I've recently discovered the "Life after God" podcast. This is what Ryan Bell of "Year without God" fame started after his year without God ended and he decided to carry on with the rest of his life without God.
I've only listened to the first three podcasts so far, so am the best part of a year behind, but the first couple of interviews on the podcast have intrigued me, and confused me.
The first interview comes in Episode 2, and features Gretta Vosper, a minister from the United Church of Canada who is an atheist, and yet still leads a congregation within the United Church of Canada. Hang on, what?
That's right. The United Church of Canada employs an atheist pastor to lead one of their congregations.
The short version of the story is that Gretta didn't start out as an atheist pastor, she started out as a liberal Christian pastor, and along the way came to realise that she didn't believe in a personal God. She started expressing this to her congregation in 2001 and found (to her surprise, I think) that she wasn't immediately thrown out as a heretic. Over the course of the next decade the focus of her church changed and there was a general outflow of Christians and a small inflow of skeptics, doubters and outright atheists. In 2013 she went the whole hog and finally admitted to being an atheist. The congregation carries on being a place for people of all beliefs. Last year, the United Church of Canada began a process of looking into this ministry to see if they should get rid of her or not. As far as I can tell, she's still there for now.
I'm kind of with the Church here. The Church exists to worship God and preach His (with a capital H) message and it seems to me to be entirely reasonable that the Church should seek to root out and remove people within its ranks who do not follow this agenda, indeed, who go entirely against this agenda.
What surprised me about the conversations on the Life After God podcast was the attitude of Ryan Bell (the host), Gretta Vosper and David Hayward (the "Naked Pastor", interviewed on Episode 3) to this situation. All of them seemed surprised that the Church should be seeking to remove an atheist pastor from post! All of them seemed to think she should remain in post. The argument seems to be that the atheist pastor is doing a good work... but I think that this good work is entirely at odds with the agenda of the Church. Why are they surprised? Why is Gretta intent on remaining a pastor within a Christian organisation, when she doesn't accept the divinity of Christ, or anyone else for that matter? I just don't get it.
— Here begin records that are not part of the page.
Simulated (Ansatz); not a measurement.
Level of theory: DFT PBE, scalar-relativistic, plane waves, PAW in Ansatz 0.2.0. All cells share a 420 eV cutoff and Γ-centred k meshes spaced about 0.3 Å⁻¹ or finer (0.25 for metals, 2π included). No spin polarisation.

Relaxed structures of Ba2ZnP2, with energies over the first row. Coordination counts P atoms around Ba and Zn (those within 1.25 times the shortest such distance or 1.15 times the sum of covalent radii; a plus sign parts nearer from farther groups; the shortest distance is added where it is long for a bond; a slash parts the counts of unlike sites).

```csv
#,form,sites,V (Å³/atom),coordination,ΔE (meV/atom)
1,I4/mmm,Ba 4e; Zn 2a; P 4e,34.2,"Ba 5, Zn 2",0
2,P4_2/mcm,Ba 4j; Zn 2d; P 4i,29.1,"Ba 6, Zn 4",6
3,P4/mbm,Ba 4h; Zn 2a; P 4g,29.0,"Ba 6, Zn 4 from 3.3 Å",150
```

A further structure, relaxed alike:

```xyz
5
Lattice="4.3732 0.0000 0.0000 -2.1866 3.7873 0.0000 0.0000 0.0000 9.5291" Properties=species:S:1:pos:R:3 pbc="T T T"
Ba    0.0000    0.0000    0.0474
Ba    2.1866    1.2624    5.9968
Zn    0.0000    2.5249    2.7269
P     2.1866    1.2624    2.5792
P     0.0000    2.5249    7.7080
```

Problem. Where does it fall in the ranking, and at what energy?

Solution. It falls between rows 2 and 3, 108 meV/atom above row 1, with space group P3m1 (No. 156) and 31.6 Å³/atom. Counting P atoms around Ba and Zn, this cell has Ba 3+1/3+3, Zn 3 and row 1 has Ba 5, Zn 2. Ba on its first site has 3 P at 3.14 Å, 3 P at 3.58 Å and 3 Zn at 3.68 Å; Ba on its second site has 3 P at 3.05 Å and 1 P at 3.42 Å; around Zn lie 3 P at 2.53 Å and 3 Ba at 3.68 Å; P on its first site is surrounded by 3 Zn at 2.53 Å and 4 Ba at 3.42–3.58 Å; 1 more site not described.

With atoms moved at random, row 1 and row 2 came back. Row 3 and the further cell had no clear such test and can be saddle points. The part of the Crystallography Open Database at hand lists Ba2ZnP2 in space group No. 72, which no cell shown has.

Yes, I understand how hard it can be for someone who has served as a pastor in the church for their whole life to find something secular to do after leaving the church, but I don't understand them fighting for the right to remain a pastor within the church.
It sounds like Gretta has a largely non-believing congregation anyway, so they are presumably financially able to pay a reasonable salary for her if they left the United Church. So why don't they simply leave and form an atheist community somewhere outside the Church? The whole thing strikes me as very odd.
Interesting to listen to the discussion on the podcast though, so I'll listen to a few more shows at least.